Queen Mary’s Manual, of which we shall have more to say later, seems to have been the source from which Burnet transcribed the Office. In his time it was in the library of R. Smith, titular Bishop of Chalcedon.
Numerous allusions in the records of the De Lisle family bear testimony to the popularity of cramp-rings in the reign of Henry VIII.[248] Edward Seymour, Earl of Hertford and afterwards Duke of Somerset, writes to Lady Lisle, in 1537:
‘Hussey told me you were very desirous to have some cramp-rings against the time that you should be brought a bedd.... I send by the present messenger 18 cramp-rings, which you should have had long ago.’[249]
John Husee writes from London on April 17, 1535, to his mistress, Lady Lisle: ‘I send you by Mr. Degory Gramefilld 59 cramp rings of silver, that Christofer Morys giveth you, and one of gold’;[250] and again, on May 2, 1538: ‘Cramp-rings I can get none out of the jewel-house. Mr. Wyllms says the King had the most part of gold, but has promised me twelve silver.’[251]
In a letter of May 13, 1536, John Husee combines denunciation of Anne Boleyn with a promise of cramp-rings to Lady Lisle:
‘Madam, I think verily that if all the books and cronycles were totally revolved and to the uttermost proscuted and tried, which against wymen hath been pennyd, contryvyd, and wryten, syns Adam and Eve, these same were I think verily nothing in comparison with that which hath been done and committed by Anne the Queen.... I think not the contrary but she and all they shall suffre. John Williams hath promised me some cramp rings for your Ladyship’;[252]
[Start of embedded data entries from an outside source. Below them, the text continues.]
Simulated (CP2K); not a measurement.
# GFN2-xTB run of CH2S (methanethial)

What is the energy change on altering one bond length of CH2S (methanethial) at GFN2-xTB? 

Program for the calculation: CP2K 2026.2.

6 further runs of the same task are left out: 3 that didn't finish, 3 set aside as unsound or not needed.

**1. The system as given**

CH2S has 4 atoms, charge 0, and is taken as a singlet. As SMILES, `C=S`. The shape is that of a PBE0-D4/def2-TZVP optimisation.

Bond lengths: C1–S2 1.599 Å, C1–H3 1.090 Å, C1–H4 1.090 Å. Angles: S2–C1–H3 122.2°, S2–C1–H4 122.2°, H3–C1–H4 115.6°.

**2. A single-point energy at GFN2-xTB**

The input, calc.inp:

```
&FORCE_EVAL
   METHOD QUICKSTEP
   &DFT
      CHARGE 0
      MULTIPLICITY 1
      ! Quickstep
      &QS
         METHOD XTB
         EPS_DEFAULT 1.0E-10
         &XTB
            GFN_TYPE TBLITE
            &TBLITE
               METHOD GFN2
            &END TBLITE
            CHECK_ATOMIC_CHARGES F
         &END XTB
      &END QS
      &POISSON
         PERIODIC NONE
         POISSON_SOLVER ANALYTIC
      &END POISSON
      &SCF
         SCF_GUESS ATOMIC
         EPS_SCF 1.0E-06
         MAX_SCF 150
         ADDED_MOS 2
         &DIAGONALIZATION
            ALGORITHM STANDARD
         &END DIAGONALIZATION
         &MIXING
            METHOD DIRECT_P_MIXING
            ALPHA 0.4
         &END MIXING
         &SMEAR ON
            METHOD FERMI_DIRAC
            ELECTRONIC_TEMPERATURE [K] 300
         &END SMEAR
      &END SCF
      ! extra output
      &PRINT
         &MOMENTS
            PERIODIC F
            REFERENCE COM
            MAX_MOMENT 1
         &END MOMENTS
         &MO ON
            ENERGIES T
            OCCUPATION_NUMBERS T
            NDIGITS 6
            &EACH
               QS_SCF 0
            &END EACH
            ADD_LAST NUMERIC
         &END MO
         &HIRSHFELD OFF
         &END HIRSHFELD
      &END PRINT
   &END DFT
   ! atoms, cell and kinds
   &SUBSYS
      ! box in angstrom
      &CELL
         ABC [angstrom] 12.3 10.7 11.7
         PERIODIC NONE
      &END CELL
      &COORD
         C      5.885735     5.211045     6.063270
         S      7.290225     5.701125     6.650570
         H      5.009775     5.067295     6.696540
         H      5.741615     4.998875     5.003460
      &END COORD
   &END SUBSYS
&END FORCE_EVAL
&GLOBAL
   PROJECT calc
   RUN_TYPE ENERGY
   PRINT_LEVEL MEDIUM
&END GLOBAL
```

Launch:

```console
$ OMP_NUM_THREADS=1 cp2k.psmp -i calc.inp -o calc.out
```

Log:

and again, six days after:
‘Your ladyship shall receive of this berer 9 cramp-rings of silver. John Williams says he never had so few of gold as this year. The king had the most part himself: but next year he will make you amends.’[253]
This day, May 19, 1536, was the day of Anne Boleyn’s execution.
Margaret Mylynton, in 1516, bequeaths to ‘my dame Croche my best gown and a kercheve, and my cramp-ring’.[254] There is nothing, however, to show that it had received the royal benediction.